Happy Easter weekend. I hope yours was special. Mine was.
It was unexpected and good and not like other years, though the other
years were good too. Instead of spending time in Iowa with family, we stayed
home. And my mom and grandma weren’t
with us. They were with my grandma’s
twin brother. He was 84, and he died
today. This has been both difficult and
good all at once.
I recently
wrote about death on this blog. What it
does to me in a tidal wave, no matter what.
It was especially meaningful to think about this today, on Easter, when
Christians celebrate who Jesus is, and what he has done. Death is overcome. There is no sting. But today I talked with my dad about how
grief and the shock of death, no matter what you expect in the end, is still
hard to deal with. And I just read this
in 'The Screwtape Letters' yesterday…
‘The humans
live in time, and experience reality successively. To experience much of it, therefore, they
must experience many different things; in other words, they must experience change.’
There we
were, eating dinner, and the phone call came.
We heard all of the short details you hear when there is too much going
on, but word has to get out. We took
turns shouting the news into Grandpa’s ear, and then, for the rest of the
afternoon, we got updates.
My grandma got to do this
amazingly powerful thing where she sat through the night and held her twin
brother’s hand as he struggled to breathe.
Excruciating, and in my own young years, hardly bearable if you think of
it too much, and then at the same time, very peaceful and good. They were born together, and she was with him
when he left today. She told me she felt
grateful. That it was a wonderful
privilege. I believe her, but I don’t understand.
In this
moment, at dinner with the rest of the family, I am the one who cried. Time and time again, as we hear about these
things, I cry. It’s not treated at all
like it’s shameful, but it’s frustrating because I’m the only one who cries at
first. Others wait until later. Once, a long time ago, a friend told me about
her dad’s death, and I cried silently the whole time I was hearing about
it. She thanked me after the story because
sometimes this is what she cannot do. (‘And
how frustrating is that?’ she said.)
Well. That is, I suppose, the
other side of things that I will never know.
I know why
I do this. I am not thinking of this one
day, or this one week. I’m thinking of a
lifetime, all at once. Of what Sherman’s
life was for 84 years, and all of the millions of small moments that made this
one life a very precious thing. I feel
it all at once, and it’s hard to compartmentalize.

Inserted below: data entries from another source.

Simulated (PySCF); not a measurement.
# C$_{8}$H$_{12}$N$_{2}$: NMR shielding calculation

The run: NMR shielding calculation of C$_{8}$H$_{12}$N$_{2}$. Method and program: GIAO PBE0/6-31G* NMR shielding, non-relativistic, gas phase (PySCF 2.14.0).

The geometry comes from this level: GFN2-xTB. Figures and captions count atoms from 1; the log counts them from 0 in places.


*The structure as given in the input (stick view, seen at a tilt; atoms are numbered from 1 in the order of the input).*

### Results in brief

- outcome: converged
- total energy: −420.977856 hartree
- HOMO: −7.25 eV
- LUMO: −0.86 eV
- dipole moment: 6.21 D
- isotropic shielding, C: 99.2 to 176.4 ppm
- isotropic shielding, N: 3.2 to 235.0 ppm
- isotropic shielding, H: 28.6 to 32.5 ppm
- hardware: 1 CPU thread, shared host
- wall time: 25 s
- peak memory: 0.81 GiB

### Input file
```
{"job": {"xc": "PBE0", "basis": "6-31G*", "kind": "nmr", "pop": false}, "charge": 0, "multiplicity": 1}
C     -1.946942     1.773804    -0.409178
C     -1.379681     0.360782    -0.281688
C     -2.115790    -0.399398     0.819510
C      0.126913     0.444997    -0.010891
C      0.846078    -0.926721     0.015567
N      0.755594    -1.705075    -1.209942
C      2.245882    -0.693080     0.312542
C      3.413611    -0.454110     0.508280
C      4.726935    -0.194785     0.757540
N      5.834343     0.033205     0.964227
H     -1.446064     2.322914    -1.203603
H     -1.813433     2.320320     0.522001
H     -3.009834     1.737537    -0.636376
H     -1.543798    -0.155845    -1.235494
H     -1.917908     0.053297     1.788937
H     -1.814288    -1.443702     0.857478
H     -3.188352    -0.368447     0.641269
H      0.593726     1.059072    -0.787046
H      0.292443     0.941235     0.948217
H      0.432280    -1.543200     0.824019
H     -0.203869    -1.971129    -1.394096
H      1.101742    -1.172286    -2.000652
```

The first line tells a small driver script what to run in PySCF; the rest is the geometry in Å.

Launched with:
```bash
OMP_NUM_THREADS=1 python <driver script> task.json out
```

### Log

I go right back to 1929 and think about the
blizzard, raging outside the door, when my grandma and her brother were born. Breech, at home, with people barely getting
the right instructions for delivery from the doctor stuck in town before the power went out. How different the world was, and all of the
things he saw in 84 years, and how special he was to my grandma, and what he
did for my life, and what it will be for the people who miss him to have to
keep remembering that, for a time, he is gone.
(Or that we are still gone.) Over dinner my grandpa talked about how he
accepts death now, and it’s because he is old, and also because of the
war. But he still looked at me
sentimentally when he saw all of the tears.
I asked him if Sherman was in his wedding.
Yes, he was. In 1953. (A question like that, I see now, shows you the time of life I'M in.)
A few weeks ago I read an
article though about how to get yourself to stop crying, and I used those skills
to keep it together. My only consolation here is that I can cry,
even quite a lot, and in about a minute look completely normal again. No puffy eyes, no blotchy face. (Relief!)
On another note, we had a good
weekend. I’d even go so far as to say
that our 90s childhood felt close at hand.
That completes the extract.